Rooting in a reality larger than ourselves is good for us, on multiple levels.  How can we create a world where the number on this questionnaire is much higher than four?

The First Task

The first time that I met with a spiritual director, he gave me a simple practice to do every day.

Each morning, I was to go into the chapel for 15 minutes, be quiet, and experience how much I was loved by God.

(And the word might not have been experience… it might have been listen or contemplate or the like… but the point was to know that I am loved.)

Predictably, I immediately fell short on multiple levels.  I did not wake up early enough.  The chatter in my mind never quieted.  I exerted way too much effort.  I became attached to my evaluation of each session. 

Seventeen years later, I see this practice, to know that we are loved just as we are, is the practice of a lifetime.  This experience anchors us, roots us, and enables a bold life lived out of this love.

I still show up to the practice, however imperfectly, knowing that I do not control the experience.  The result is not up to me.  My job is show up consistently… to ready the sails for whenever the wind would blow.

Hiding Under the Mess

When our sons can’t find the toy or the book that they are looking for, we’ve learned that the most productive thing to do is to start cleaning up the mess.  When we clean up, we inevitably find the thing we were looking for.

The mess is where things go to hide.

In our church and world, there is plenty of mess.  And by mess, I do not mean conflict.  Conflict can be healthy and will always be with us.  

The mess I mean is what happens when we do not practice empathy on the “other side” of the conflict, choosing instead to whip up the indignation of “our side” against the other.  This failure of empathy creates a mess: layers of wrecked communication, triggered egos, activated amygdalas.  This mess confuses the important issue at hand and barricades us more deeply on our illusory moral high ground.

Too often, the mess is where we go to hide, and almost always unconsciously.  Hide from our own vocation, our own capacity for connection, commitment, and contribution.  

It is far easier to focus on someone else’s mess than to do the hard work we are meant to do.

Holiness, I think, consists in realizing that we are not better than anyone else and all need grace in a profound way.  This humility frees us to begin to clean up the mess and find the love we were seeking in the first place.

Opening the Next Door

I am a big fan of our realtor, particularly in how she introduces us to a home on the market.

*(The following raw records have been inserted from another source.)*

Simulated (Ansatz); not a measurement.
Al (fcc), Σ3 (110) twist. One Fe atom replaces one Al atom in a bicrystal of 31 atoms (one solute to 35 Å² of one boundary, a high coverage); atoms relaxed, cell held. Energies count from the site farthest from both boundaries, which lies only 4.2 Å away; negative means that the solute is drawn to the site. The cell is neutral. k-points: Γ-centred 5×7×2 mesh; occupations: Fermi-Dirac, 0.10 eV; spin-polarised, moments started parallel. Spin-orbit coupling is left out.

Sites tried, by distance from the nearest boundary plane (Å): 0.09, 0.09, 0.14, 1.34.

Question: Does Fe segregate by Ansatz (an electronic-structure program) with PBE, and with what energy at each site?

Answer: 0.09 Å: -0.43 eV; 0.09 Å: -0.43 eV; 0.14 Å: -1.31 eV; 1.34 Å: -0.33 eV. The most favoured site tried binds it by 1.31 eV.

She is calm and kind as she walks with us through a new space, attentive to any question that we might have. And while offering this warm presence, she also seems to be one step ahead. Somehow she is always able to turn on the lights in the next room and to open the doors, closets, and cabinets.

Her seasoned attentiveness frees us to see more than we might, and act, free of pressure, from this expanded vision.

Folks who are skilled at accompaniment do something similar, I think. They are able to tune in, freed from their own inner chatter. Their attentive, generous presence helps us see our own experience in better light. Their questions open doors and turn on the light switch that we couldn’t quite reach.

What would it take for the church to be a network of people who accompany each other like this?

Isolated Conscience

We know the conscience to be the “most secret core and sanctuary of a [person]. There [we are] alone with God, Whose voice echoes in [our] depths.” (Gaudium et Spes, 16) 

The capacity of conscience, though, is not automatic.  It needs certain things to grow.  Grace, certainly, and particularly in the form of encounter with people of varied experience as well as space to reflectively integrate this encounter.  Conscience thus formed leads us to a life animated by and in the service to deep love.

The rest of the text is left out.